Homi Kharas's picture

2013 World Bank / IMF Annual Meetings When the negotiations for IDA17 were wrapped up in December, there was great relief that IDA deputies were supportive of an IDA expansion despite their own significant budget difficulties. As part of that package, the World Bank Group itself pledged to give IDA $3 billion from profits.

This was a generous gesture by the World Bank (albeit a drop in the bucket of total aid), but how good was it for the global development effort? Consider the following—net disbursements of official grants and concessional loans (the category where IDA flows appear) have expanded from $39 billion per year in the 1980s (in constant 2005 dollars) to $85 billion in 2010 and 2011. In contrast, official non-concessional lending (the category where IBRD and IFC flows appear) has stayed steady. The latter was $15 billion in the 1980s and $22 billion in 2010/11. This picture is even more striking when considering the amounts in terms of recipient GDP. Grants and concessional flows to low income countries have gone from 3% of their GDP in the 1980s to 13% today, while non-concessional flows to lower middle-income countries (excluding India and China) have gone from 0.7% to 0.3% of their GDP. In fact, from 2000 to 2009, non-concessional flows to lower middle- income countries (and to developing countries as a whole) were negative, implying that developing countries repaid more to official development agencies than they received in gross disbursements.

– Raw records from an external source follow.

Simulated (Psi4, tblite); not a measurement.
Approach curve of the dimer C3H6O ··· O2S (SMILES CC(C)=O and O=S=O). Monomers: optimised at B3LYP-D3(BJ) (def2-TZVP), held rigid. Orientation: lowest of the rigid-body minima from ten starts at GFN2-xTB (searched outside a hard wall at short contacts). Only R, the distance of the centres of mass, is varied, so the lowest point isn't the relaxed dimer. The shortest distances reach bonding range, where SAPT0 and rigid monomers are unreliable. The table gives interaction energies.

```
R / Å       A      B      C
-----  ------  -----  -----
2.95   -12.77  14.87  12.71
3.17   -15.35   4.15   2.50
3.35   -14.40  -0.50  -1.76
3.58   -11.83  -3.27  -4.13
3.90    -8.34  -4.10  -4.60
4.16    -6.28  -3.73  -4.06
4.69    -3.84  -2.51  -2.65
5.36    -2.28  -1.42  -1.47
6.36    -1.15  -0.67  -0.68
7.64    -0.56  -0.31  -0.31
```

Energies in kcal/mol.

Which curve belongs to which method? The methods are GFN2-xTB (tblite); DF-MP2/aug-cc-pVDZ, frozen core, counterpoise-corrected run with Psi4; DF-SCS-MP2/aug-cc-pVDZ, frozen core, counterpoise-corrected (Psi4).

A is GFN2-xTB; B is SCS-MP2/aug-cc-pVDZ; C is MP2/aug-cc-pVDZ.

The world has made a concerted effort to increase aid and this is good news for low income countries, but it is of scant help for middle income countries. Even though there are many more lower middle-income countries today than ever before, their aggregate share of grants and concessional assistance has remained the same. The pie simply has to be spread among more countries and more people.

The main agency responsible for helping lower middle-income countries is the IBRD. The IBRD was for many years the largest member of the World Bank Group. But in 2013 an astonishing landmark was passed—IBRD commitments were smaller than those of either the IFC or IDA. IBRD has become the “little sister” of the WBG after years of being the “big brother” that would always take care of its siblings.

So should we be applauding the transfer of large resources from IBRD to IDA?

This is a complicated question with no easy answer, and I don’t want to try and be comprehensive here. IDA needs to be large and strong to play a leadership role in a world where there are many more providers of aid and growing fragmentation. But the same applies to IBRD. So the question about taking from one to give to the other should at least be asked and seriously studied. A back-of-the envelope calculation shows what is at stake.

Let’s assume that global development is best served by trying to maximize the grant element of resources that are transferred to developing countries (I know that there are issues about aid effectiveness, but leave these aside for now). For each dollar transferred from IBRD to IDA, IDA can provide one additional dollar in grants.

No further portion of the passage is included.